Is there a certain formula for derivatives?

1 Answer

Yes, but not just one formula. There are many.

The derivative (of a differentiable function), #y=f(x)#, at the point #x=a# is defined by the following limit

# f'(a) = lim_(x rarr a )(f(x)-f(a))/(x-a) #

With a slight change of notation we can write:

# dy/dx = f'(x) = lim_(h rarr 0 ) (f(x+h)-f(x))/h #

In some older texts the notation may involve #deltax# or #Deltax#, instead of #h# giving an identical result:

# f'(x) = lim_(deltax rarr 0 ) (f(x+deltax)-f(x))/(deltax) = lim_(Deltaxrarr 0 ) (f(x+Deltax)-f(x))/(Deltax)#

It represents both the rate of change of the function, and the gradient of the tangent line at any particular point. If the limit does not exists then the function is not differentiable.
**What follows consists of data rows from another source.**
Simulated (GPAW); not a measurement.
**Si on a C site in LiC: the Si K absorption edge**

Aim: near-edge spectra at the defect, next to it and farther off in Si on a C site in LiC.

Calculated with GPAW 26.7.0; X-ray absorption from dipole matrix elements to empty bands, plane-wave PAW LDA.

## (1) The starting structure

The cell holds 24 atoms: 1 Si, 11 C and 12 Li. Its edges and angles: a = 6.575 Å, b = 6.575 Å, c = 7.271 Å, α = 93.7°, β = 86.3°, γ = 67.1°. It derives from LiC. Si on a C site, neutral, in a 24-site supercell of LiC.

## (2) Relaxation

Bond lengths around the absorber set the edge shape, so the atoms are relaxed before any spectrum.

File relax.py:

In practice we do not derive the derivative from first principles using the limit definition, but instead we use various rules that can be proved to be true;

Power Rule: #d/dx(x^n) = nx^(n - 1)#

Example: Find #dy/dx# for #y = 2x^7#.

We have #n = 7#, so the derivative is #dy/dx = 14x^(7-1) = 14x^6#

Chain Rule: #d/dx(f(g(x)) = f'(g(x)) * g'(x)#, in other words the derivative of the composition #f(g(x))# is the inner function times the outer function.

Example: Find #dy/dx# for #y = (x +2)^7#

We let #u = x + 2# and #y = u^7#. Then, by the power rule, #dy/(du) = 7u^6# and #(du)/dx = 1#.

#dy/dx = dy/(du) * (du)/dx#

#dy/dx = 1 * 7u^6#

#dy/dx = 7(x + 2)^6#

Product Rule: #d/dx(f(x) xx g(x)) = f'(x)g(x) + f(x)g'(x)#

Example: Find #dy/dx# for #y = (x + 2)(x^2 - 1)#

We let #f(x) =x + 2# and #g(x) = x^2 - 1#. Then #f'(x) = 1# and #g'(x) = 2x#.

#dy/dx = 1(x^2 - 1) + 2x(x + 2)#

#dy/dx = x^2 - 1 + 2x^2 + 4x#

#dy/dx = 3x^2 + 4x-1#

Quotient rule: #d/dx((f(x))/(g(x)))=(g(x)f'(x)-f(x)g'(x))/(g(x))^2#

Example: Find #dy/dx# for #y=x/(x + 1)#

We let #f(x)=x# and #g(x)=x + 1#. Then #f'(x)=1# and #g'(x)=1#
#dy/dx=(1(x + 1) - 1(x))/(x + 1)^2#

#dy/dx =1/(x + 1)^2#

Here are a few other useful derivative formulas I think you should know.

#d/dx(lnx) = 1/x#

#d/dx(sinx) = cosx#

#d/dx(cosx) = -sinx#

Once you get good at the basic differentiation rules, you may be asked to solve problems that combine the differentiation rules in interesting ways.

Example: Find #dy/dx# for #y = ln(secx)#

First of all, note that #secx = 1/cosx#. The function becomes

#y = ln(1/cosx)#

There are a few ways of differentiating this.

a) you could use the quotient rule to differentiate #1/cosx# and then the chain rule to differentiate #y#.

b) you could rewrite #1/cosx# as #(cosx)^-1# and then differentiate using the chain rule twice.

c) you could use the laws of logarithms to simplify and then differentiate. I'll use this method.

By the rule #ln(a/b) = lna - lnb#, we have:

#y = ln(1/cosx) = ln1 - lncosx = 0 - ln(cosx) = -ln(cosx)#

By the chain rule, we have

#dy/dx = -1/cosx * -sinx = sinx/cosx = tanx#

Hopefully you now get a good idea what differentiation is about!